In ten years’ time, there’s a good chance that the main concern in the western world will be the threat of population collapse. Fertility rates are falling everywhere and no government has found a way of reversing the trend. Plenty have tried. South Korea has so far spent $200 billion on tax breaks and lowering childcare costs and has succeeded only in beating its own record for the world’s lowest birth rate, year after year. In Italy, the situation is close to a crisis, and in France it’s not much better.
If this continues, the welfare state model, which depends on a decent worker-to-pensioner ratio, will collapse. There will not be enough tax revenue to finance pensions. A recent study in Italy showed that for every pensioner there are three people of working age, but by 2050 the ratio is projected to be closer to 1:1. The promise of a decent state pension would have to be withdrawn.

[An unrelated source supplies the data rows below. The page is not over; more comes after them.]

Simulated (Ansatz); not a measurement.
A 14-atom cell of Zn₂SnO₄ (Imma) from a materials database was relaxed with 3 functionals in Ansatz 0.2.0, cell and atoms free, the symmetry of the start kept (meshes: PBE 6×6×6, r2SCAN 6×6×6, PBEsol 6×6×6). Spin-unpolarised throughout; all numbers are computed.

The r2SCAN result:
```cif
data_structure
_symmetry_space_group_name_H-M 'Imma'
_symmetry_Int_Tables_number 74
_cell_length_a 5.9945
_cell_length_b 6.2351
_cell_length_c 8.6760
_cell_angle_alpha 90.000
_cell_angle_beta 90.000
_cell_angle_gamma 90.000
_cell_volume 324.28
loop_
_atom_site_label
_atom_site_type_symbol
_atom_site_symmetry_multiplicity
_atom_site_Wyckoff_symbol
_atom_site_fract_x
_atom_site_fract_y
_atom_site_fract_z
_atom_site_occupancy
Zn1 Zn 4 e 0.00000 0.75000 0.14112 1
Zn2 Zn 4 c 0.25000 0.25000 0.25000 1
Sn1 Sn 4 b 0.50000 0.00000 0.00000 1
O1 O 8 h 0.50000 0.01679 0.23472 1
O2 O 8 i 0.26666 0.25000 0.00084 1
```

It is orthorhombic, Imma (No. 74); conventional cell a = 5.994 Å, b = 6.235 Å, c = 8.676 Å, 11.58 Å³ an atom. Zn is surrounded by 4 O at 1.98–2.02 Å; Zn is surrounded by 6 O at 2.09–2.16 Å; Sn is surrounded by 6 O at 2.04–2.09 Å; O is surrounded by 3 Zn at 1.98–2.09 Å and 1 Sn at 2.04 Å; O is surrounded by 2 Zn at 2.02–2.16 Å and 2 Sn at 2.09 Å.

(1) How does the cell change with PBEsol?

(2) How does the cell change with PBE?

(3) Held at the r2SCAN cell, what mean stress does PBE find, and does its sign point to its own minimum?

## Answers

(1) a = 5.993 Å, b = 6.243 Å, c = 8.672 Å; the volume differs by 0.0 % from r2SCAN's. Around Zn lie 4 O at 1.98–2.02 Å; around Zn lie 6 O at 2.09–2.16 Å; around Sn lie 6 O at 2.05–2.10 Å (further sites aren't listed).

Japan’s Prime Minister Fumio Kishida refers to his country’s falling birth rate as an existential threat. Giorgia Meloni says the same in Italy. For Marine Le Pen, a plan to increase the birth rate is part of her economic policy. The ‘increase in childless families’ is lamented by the AfD in Germany. This is likely to be a theme in the European parliament this year because in almost every country in Europe the working-age population has already started to decrease. This decline is expected only to accelerate.
This is not the case, however, in Britain. We learned this week that our working-age population is projected to keep rising. The figures were greeted with dismay, viewed as a result of out-of-control immigration. But which is the worse problem to have – too many people or too few? As South Korea has found out, no amount of panicked policy initiatives have succeeded in encouraging couples to have more children.